When speaking with students – an opportunity I seize just as often as I can – I talk, naturally, about the tangible career-building benefits of belonging to the OBA, but I also underscore the less quantifiable but perhaps even more lasting impact of engaging with this community.
When we start out on this path, there are many dazzling, larger-than-life lawyers we look up to – those whose careers, abilities and achievements inspire us and, often, leave us in awe. The opportunities to learn from those grandiose game-changers and to gain access to their insight and expertise – through OBA CPD programs, or call-in series, or award dinners, or articles – help us become more savvy, knowledgeable lawyers.
The opportunities to actually meet and interact with these leaders in law – to chat with them, to laugh with them, to even learn alongside them – through OBA book clubs, or cooking demonstrations, or mentorship events, or cultural celebrations – help us become more confident, content lawyers. We are reminded that, no matter how experienced, or accomplished, or imposing-in-court any of our cohort may be, we are all, at the end of the day, just people. People who serve our clients to the very best of our abilities with an air of assurance and unflappability, but people who also possess myriad non-legal interests, hectic personal lives, and many moments of self-doubt.

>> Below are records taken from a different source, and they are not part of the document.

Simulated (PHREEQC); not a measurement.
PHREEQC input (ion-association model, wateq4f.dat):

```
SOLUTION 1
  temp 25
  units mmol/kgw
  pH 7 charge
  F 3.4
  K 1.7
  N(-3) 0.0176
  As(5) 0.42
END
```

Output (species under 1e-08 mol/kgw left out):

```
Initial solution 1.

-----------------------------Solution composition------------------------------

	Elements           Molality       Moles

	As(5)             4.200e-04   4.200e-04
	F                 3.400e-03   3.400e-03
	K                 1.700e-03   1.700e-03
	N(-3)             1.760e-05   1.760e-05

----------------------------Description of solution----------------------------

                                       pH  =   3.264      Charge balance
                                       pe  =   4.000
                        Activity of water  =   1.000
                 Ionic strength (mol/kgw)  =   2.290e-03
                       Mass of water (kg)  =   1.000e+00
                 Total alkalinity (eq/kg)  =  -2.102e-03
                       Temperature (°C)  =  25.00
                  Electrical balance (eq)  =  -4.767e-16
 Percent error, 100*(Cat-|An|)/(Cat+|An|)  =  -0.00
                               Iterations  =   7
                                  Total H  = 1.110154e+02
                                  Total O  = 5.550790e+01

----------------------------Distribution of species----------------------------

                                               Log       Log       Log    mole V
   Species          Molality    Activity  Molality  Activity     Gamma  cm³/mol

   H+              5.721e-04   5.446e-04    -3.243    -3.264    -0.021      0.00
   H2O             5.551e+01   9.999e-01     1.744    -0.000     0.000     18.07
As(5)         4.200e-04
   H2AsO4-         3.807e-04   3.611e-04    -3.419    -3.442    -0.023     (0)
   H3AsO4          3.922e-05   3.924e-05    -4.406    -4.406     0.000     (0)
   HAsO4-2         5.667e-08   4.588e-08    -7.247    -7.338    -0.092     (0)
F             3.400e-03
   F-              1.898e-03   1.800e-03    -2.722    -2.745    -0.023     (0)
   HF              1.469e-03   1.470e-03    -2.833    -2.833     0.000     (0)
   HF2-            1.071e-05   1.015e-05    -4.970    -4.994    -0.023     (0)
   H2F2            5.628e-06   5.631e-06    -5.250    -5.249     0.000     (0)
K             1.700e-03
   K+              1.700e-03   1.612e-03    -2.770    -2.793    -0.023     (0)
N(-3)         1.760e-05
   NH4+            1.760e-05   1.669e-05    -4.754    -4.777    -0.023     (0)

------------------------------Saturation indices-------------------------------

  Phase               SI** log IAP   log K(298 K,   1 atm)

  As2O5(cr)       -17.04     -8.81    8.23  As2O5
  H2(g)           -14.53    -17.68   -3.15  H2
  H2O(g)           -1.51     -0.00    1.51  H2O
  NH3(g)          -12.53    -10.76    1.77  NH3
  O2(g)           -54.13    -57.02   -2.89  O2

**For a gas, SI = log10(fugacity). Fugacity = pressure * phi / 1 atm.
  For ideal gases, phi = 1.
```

This reality is the crux of the OBA’s “Serving the Whole Lawyer’ approach but it’s also a real comfort, I think, to those who sense there is such a thing as a perfect career – a successive string of victories toward dominance in a field – when the truth is we all experience setbacks, defeats and embarrassments that make us better in the long run … not to mention more resilient and relatable! And commiserating with others who have walked in our shoes is all part of how we gain perspective and grow.
There is plenty out there in the world to discourage us and drag us down – the OBA is where we come to be buoyed and built up by those who empathize and understand.
In my final President’s Message of 2022, I present this plea to all dedicated members of this demanding and rewarding calling: Let’s not be our own worst critics. Take a look at this video message from members of the OBA’s first all-female officers’ team in celebration of Women’s History Month, and you’ll find a theme in the ‘advice to my new-to-the-profession-self’: be less hard on yourself and more gentle; trust and be true to yourself; slow down and invest as much in your self-care as you do your career. Sage advice for all of us, regardless of age or stage.
I wish you a holiday break in which you can celebrate your triumphs and shake off your self-doubt, and a New Year that is happy, hopeful and fulfilling.